CHOPIN Complete Piano Sonatas

Record and Artist Details

Composer or Director: Fryderyk Chopin

Genre:

Instrumental

Label: Onyx

Media Format: CD or Download

Media Runtime: 77

Mastering:

DDD

Catalogue Number: ONYX4152

ONYX4152. CHOPIN Complete Piano Sonatas

Tracks:

Composition Artist Credit
Sonata for Piano No. 1 Fryderyk Chopin, Composer
Fryderyk Chopin, Composer
Joseph Moog, Piano
Sonata for Piano No. 2, 'Funeral March' Fryderyk Chopin, Composer
Fryderyk Chopin, Composer
Joseph Moog, Piano
Sonata for Piano No. 3 Fryderyk Chopin, Composer
Fryderyk Chopin, Composer
Joseph Moog, Piano
This new, well-filled disc from Joseph Moog, Gramophone’s 2015 Young Artist of the Year, gives us a chance to assess him in two of the great masterpieces of the Romantic piano literature.

It’s significant, however, that his account of Chopin’s youthful First Sonata, which certainly makes no claims to masterpiece status, is the most satisfying. Here one can only listen agog to the patrician technique, the ability to dispatch octaves as easily as single notes and to keep even the busiest contrapuntal textures clear and unmuddled. Rhythms skip along, passagework sparkles – the result is a delight. The Second and Third Sonatas, however, ask for more, and Moog doesn’t consistently deliver it.

In some respects he need fear no comparisons: few can have played the Scherzo or finale of the Third with such jaw-dropping precision and velocity, and the Second’s perpetuum mobile finale is, predictably, a tour de force. The sound is excellent, too. But something’s not quite right when the Second Sonata’s first movement starts at times to sound like a technical exercise, with sheer speed apparently a priority; yet this is sometimes how it sounds to me, most noticeably as we shift into triplet crotchets at the end of the exposition (from 1'50"). There’s an impressively intense concentration in the Funeral March, but also a lack of poetry in the central section, which is not in any rush (and quite slow by the clock, in fact) but strangely unloving; likewise the Scherzo’s central section. Listen to Argerich or Pollini, to name but two, to hear what these apparently straightforward notes can become.

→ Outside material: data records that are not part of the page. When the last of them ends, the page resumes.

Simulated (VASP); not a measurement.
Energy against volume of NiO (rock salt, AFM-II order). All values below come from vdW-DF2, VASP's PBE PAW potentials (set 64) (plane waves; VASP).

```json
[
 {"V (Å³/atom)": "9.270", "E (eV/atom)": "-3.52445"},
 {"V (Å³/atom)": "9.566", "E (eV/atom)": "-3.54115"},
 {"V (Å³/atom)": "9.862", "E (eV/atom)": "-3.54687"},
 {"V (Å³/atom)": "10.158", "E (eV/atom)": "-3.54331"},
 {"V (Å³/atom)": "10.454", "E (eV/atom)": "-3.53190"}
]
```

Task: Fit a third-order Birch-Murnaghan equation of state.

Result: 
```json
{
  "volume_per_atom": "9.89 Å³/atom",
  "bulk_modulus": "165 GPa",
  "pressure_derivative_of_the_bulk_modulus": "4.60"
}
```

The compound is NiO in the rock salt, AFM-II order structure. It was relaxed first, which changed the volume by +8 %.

The same virtues and drawbacks persist in the Third Sonata, where Moog is big on clarity but again short on poetry and, in the first movement, patience – again, Pollini is just one who shows how you can have all three.

There’s a lot to be impressed by, and the young pianist’s fans will be interested to hear him in the repertoire. For me, though, this disc shows that Moog’s Chopin has some way to go.